At one point that afternoon, he fell asleep on my shoulder and I was really offended about this. I AM NO ONE’S PILLOW.
We were on the mend by later in the evening though. I guess. I had mostly forgiven him for taking too long in Target when he knew I was in the car waiting, and for not reading my psychic hunger pangs that were moaning, “BUYYYY ERINNNN A SNACKKKK” so then he went to Rite Aid and basically chucked a granola bar at my face. And then I bitched because it was apple cinnamon and I wasn’t in the MOOD for apple cinnamon.
But then I needed a distraction during the terrible Pens game that night, so I forced Henry to pretend like he liked me long enough for me to take stupid pictures using a photobooth app and he was like, “This is really dumb.” And it was pretty dumb. Especially when I was like, “NOW I’M GOING TO PRETEND TO TELL YOU A SECRET” and he was like, “That’s not my ear.”
I was mad at him again yesterday. Chooch had a 2-hour delay because of Winter, so I worked from home in the morning and then begged Henry to drive me to work once I pushed Chooch out the door for school, but Henry was all, “Work excuses, etc” so I had to walk in miserable snow and cold to the trolley stop and apparently the only people who use the trolley at 11am are cash paying motherfuckers so the trolley spent FOREVER at every stop while I was being pinned against the wall of the trolley by some bitch’s baby stroller. It was just awful, so I texted Henry and told him that I fell on my walk to the trolley because I wanted him to feel terrible.

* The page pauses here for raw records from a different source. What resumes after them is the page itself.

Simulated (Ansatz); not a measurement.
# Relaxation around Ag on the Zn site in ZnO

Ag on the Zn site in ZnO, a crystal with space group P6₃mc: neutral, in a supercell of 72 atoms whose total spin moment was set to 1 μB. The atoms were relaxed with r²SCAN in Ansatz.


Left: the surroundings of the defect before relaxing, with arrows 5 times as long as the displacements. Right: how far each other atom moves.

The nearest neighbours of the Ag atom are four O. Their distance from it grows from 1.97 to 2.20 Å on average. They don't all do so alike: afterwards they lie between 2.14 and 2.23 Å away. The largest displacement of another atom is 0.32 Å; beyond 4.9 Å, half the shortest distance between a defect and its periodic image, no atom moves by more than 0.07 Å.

He was all, “ARE YOU OK?!?!” and I waited a full hour before replying, “Not really.” I told him I hurt my hip, and then to make sure my bases were covered, I prepped Barb and Wendy just in case Henry decided to check in with them, which he sometimes threatens to do.
“Tell him that you saw me and I was dragging my leg behind me,” I urged Barb, who excitedly said, “OK BOSS! SURE BOSS!” because Barb loves deception.
And then today we were laughing because Henry was all concerned about my fake fall when he actually DID fall on Saturday. Did I tell you this story? No? WELL IT’S A GOOD ONE.
(It’s not that good.)
Henry got up early on Saturday to cheat on me, I mean, “to go to work for a little bit.” He thought the sidewalk was just wet from rain but it was FROZEN. So he slipped and fell on our sidewalk and came right back in the house and went back to bed. When we woke up later on, he very casually told me what happened, and then I proceeded to not give a fuck. Henry spent the rest of the day functioning like a normal person who hadn’t just bit it on ice, so it was easy for me to continue my streak of not being a concerned and sympathetic girlfriend. But then I’d jovially punch him, because that is how I show LOVE, and he would moan, “OW MY ELBOW. I HURT MY ELBOW WHEN I FELL.” And that’s all boo-hoo, so sad too bad, and whatever, but I think it’s awfully convenient that he just happened to “fall” on “ice” when he had a few pages of chores lined up for the weekend. I was pretty incensed about that. AND I DON’T MEAN THAT I STUNK OF NAG CHAMPA.
I never have any pity on him when he’s sick or gets hurt. Remember when his co-worker ran over his foot with a pallet jack? No? Well, it happened and it was hilarious because he literally said nothing about it all day, until he came to pick me up from work that night, got out of the car and said, “I think my foot is broken, can you drive?” Fuck, people—if that had been my foot getting pancaked by a pallet jack, you best believe I’d have hollered about it from the hills of every last social media platform. 140 vulgar yells on Twitter. Pictures of the bruises and swelling on Instagram. A vague and mysterious musing on Facebook to bait people into fishing for details. A whiny, TLDR blog post further martyring myself while turning off even more blog readers. A DIY tutorial for a rustic pallet jack murder weapon, with a mason jar holder and decorative Pom-Pom fringe, pinned on Pinterest. Yearly reshares of Timehop from that day, prefaced with “That time when I lost my foot in The War.” Sometimes Henry’ll wince all these years later when he steps down wrong and I’ll cry, “WHAT’S THE MATTER? PALLET FOOT?!” And he gets so mad.) So I kept manhandling him and making (un)reasonable demands of him all weekend, and finally he snapped and said, “YOU KNOW, THANK GOD I DIDN’T GET SERIOUSLY INJURED WHEN I FELL. I WOULD PROBABLY STILL BE LAYING OUT THERE BECAUSE YOU AND CHOOCH ARE USELESS.”
And then I couldn’t stop laughing while picturing him, lying prostrate and crippled on the sidewalk, with crows picking away at him. I’m sure Chooch and I would have discovered him eventually, once it was time for our first feeding.